It’s rather unusual for a 23 year olds heart to stop.  That’s what we thought too.  Investigation determined a drug to blame.  Not that kind of drug, but the contraceptive drug, Yaz.  Ironic that I took it because I wasn’t I a position, or frame of mind to have a baby, instead, I nearly became one again, from a neurological view, anyways.

I’ve spent the last 5 years repeating the physical motions, among overcoming, and learning to work with new cognitive and physical impairments.  I still work around spastic muscle activity, that makes walking, jogging, and running quite difficult, if not frightening too. 

Blueberry cove 1/2 marathon in Tenants harbor, ME. This photo is a great indicator of my lack of speed. Notice the walkers beside me, barefoot, (pregnant), and in street clothes.

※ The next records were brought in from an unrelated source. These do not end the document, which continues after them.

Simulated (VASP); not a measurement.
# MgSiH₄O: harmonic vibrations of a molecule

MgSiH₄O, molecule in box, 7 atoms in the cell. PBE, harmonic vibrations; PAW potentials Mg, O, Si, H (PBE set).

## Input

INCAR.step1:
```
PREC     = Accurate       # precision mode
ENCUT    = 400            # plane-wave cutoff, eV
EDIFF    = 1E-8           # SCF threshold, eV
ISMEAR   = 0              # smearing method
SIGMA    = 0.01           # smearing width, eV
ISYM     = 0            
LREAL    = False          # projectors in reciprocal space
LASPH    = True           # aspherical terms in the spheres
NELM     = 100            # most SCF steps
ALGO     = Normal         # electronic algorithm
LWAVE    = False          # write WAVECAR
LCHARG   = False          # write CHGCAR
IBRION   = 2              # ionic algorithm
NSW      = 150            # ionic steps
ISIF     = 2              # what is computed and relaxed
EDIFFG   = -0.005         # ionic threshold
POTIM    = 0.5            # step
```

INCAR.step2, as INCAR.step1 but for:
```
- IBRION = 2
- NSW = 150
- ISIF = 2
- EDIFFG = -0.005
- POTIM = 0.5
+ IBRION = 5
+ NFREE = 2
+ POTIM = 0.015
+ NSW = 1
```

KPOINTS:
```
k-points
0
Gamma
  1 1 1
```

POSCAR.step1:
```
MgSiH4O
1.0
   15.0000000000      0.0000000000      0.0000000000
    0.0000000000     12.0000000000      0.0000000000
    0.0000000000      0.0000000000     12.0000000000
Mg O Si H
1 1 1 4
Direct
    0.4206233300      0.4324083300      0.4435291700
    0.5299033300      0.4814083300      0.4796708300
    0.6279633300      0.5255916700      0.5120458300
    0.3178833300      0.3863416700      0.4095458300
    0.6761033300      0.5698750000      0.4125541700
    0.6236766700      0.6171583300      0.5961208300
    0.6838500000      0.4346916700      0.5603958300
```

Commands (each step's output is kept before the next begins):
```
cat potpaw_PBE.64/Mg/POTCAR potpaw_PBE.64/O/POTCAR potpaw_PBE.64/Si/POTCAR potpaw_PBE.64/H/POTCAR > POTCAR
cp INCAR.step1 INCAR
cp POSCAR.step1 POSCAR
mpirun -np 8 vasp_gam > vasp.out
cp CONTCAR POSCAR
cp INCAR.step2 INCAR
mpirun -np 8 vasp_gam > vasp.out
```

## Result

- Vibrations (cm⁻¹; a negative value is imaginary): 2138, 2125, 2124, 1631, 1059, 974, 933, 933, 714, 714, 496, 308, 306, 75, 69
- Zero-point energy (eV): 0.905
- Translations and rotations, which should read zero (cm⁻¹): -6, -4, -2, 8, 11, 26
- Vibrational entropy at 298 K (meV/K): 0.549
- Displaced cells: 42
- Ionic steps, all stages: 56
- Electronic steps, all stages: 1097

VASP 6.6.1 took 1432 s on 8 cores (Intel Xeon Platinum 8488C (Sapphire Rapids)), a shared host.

In 2011, I hatched the idea to use a baby jogger, like the walker I’d had… And destroyed.  I wanted to move faster, and cover more terrain.  My vision was dramatically affected by my brain injury.  My brain takes more time to process the world around me.  I’d get the support, and stability I needed, with the added bonus of being able to feel whatever terrain was coming up.  My father is also an avid runner, was immediately on board.  He actually bought the jogger off a woman at the grocery store, out of her car.  Imagine my surprise.  My brain injury support professionals were hesitant at first, but, once I had the jogger, there was no stopping.  I did a 10k, and a handful of 5ks that first year, here, and in my home state, of Maine.  In 2012, I stepped up the distance to do two half marathons.  A long-time family friend offered the opportunity to run the premiere of a half marathon, on a scenic cove in Maine.  The course was very hilly, and stress was impossibly high, as the roads weren’t closed.  13.1 miles later, I didn’t care if I never saw that jogger again.  Although, a month later, I found myself eagerly anticipating my next half marathon  opportunity. 

The opportunity to run again isn’t about pace, speed, or distance for me.  It’s about proving to myself that there is always more to live for, even when your world tells you, it’s not possible.  Running is a sport for those with the ability to persist, and persevere.  I am so thankful to this sport, and it’s community, for whole-heatedly embracing me, and my very unlikely odds.

-Courtney C. Blasius-

{ 10 comments… read them below or add one }

1 Staci Carter-Kelly June 19, 2013 at 6:57 pm

I saw you running in the Vermont City Marathon and was so inspired. It was my first marathon and I was injured, but determined to finish. By the 20 mile mark I could no longer run and was feeling sorry for myself. I saw you shortly thereafter and was so inspired by your strength and courage. Thank you for helping me finish my first marathon!

2 Holly June 19, 2013 at 11:20 pm

You are truly amazing and inspiring, Courtney- always were, and still are! Love you girl!

3 Danielle June 20, 2013 at 6:07 am

Your strength is beyond what words can describe, Courtney. The couple times I’ve seen you on my way to work in my car, has made me want to stop in the middle of the road and start running with you! Run Happy!!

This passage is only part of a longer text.